Troubleshooting a Red-Dot Scope

posted on November 14, 2016

Like many of us in the shooting fraternity who have a degree of seniority, my eyes aren’t what they used to be. For that reason, I invested in a few red-dot sights from different makers to see if they could help my marksmanship skills, which have been diminishing due to the inability to see my iron sights. I initially started with rimfires: a rifle and a pistol, each chambered in .22 LR, with the hope of familiarizing myself with red-dots sights before transitioning to select centerfire guns I currently use for target shooting and home defense. What originally seemed like a good idea has become the source of frustration.

The first time I looked at the dot it resembled a teardrop, which made me think my eyes were worse than I initially thought. I got a second opinion from a younger set of eyes, and to my relief, they saw the same thing. I expected a round dot—not a smear upon which to focus. Is this normal?

Also, is the dot supposed to move when adjusting for windage and elevation similar to zeroing scope with a more traditional reticle? Dials on two of the red-dots suggest each click is .5 MOA and the other, which is more of screen type sight as opposed to a tube, lists 1 MOA per click. None of the three seem even close if they move at all. I’d really appreciate any insight you can provide.

David Thorpe, Austin, TX

I can sympathize with your frustration, having had some similar experiences with various types of electronic sights.

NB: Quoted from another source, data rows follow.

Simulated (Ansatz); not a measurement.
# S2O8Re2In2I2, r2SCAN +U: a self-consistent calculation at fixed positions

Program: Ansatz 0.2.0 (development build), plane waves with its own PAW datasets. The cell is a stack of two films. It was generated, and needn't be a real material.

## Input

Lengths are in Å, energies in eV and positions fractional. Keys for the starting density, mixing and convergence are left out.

Most of the red-dot sights on the market have some degree of “bloom” or appear to flare when turned up to the higher intensity levels. This is less apparent in higher-end models, but tends to be a fact of life in entry-level offerings. I recommend lowering the dot’s intensity so you can see it well enough in prevailing light conditions to identify it on your target, leaving those maximum settings for when the light conditions make them necessary. If the dot still looks like a smear or odd geometric shape with the intensity dialed down, there is little you can do but live with it or return the sight for replacement. Expect a little flare, but it should be somewhat circular in shape.

Armed with this information, it might be a good idea to visit your local dealer and compare what you are seeing with your red-dots to other brands available. In particular, look at the most expensive and the least expensive available, which should provide you some perspective.

In reference to adjusting the dot to obtain a satisfactory zero for the firearm it is mounted on, expect the movement to adjust the strike of the bullet on the target to correspond with a conventional rifle or pistol scope. Like the standard firearm optic, I like to “exercise” the windage and elevation dials fully across their ranges of motion several times and then centering the dot back at mechanical zero before zeroing the optic to the gun. When any optic is new the internal mechanism may be a little “sticky.” “Exercising” the dials spreads the lubricant and may smooth out any rough spots in the movement, which allows the adjustment to correspond with the host firearm.

I usually zero my red-dot sights at 50 yards unless there is an extenuating circumstance that dictates otherwise. Remember, .5-MOA clicks only move the impact of the round .25 inch per click at that distance. In this case, it means after you boresight and shoot your first group, you may have to move the windage and elevation more clicks for correction to zero the optic than originally perceived.

Assuming you can achieve zero with your red-dot sight and rifle, shooting a “square drill” will validate the accuracy of the windage and elevation adjustments or lack thereof.

The square drill starts with shooting a three- to five-shot group at a known zero for a particular gun. I usually move the windage followed by the elevation screws the recommended amount of clicks for 12 inches of movement after each group until I form a 12-inch square. Ideally, I will end up at the same place on the dials that I started at with the final group ending up on top of the original group. If your red-dot sight can’t track and make consistent movements of the rounds impacting on the target, it needs to go back to the factory for repair.

The move to red-dot sights has its own set of challenges and solutions. Not all are as difficult as you seem to have experienced. Start with known, quality and tested equipment and your shooting will be extended on into the future. Don’t hesitate to experiment to see what works best for you once you validate the quality of the equipment with which you are working. As a result, the familiarity you gain will aid you with noticeable success—in the form or enhanced proficiency—provided you practice regularly.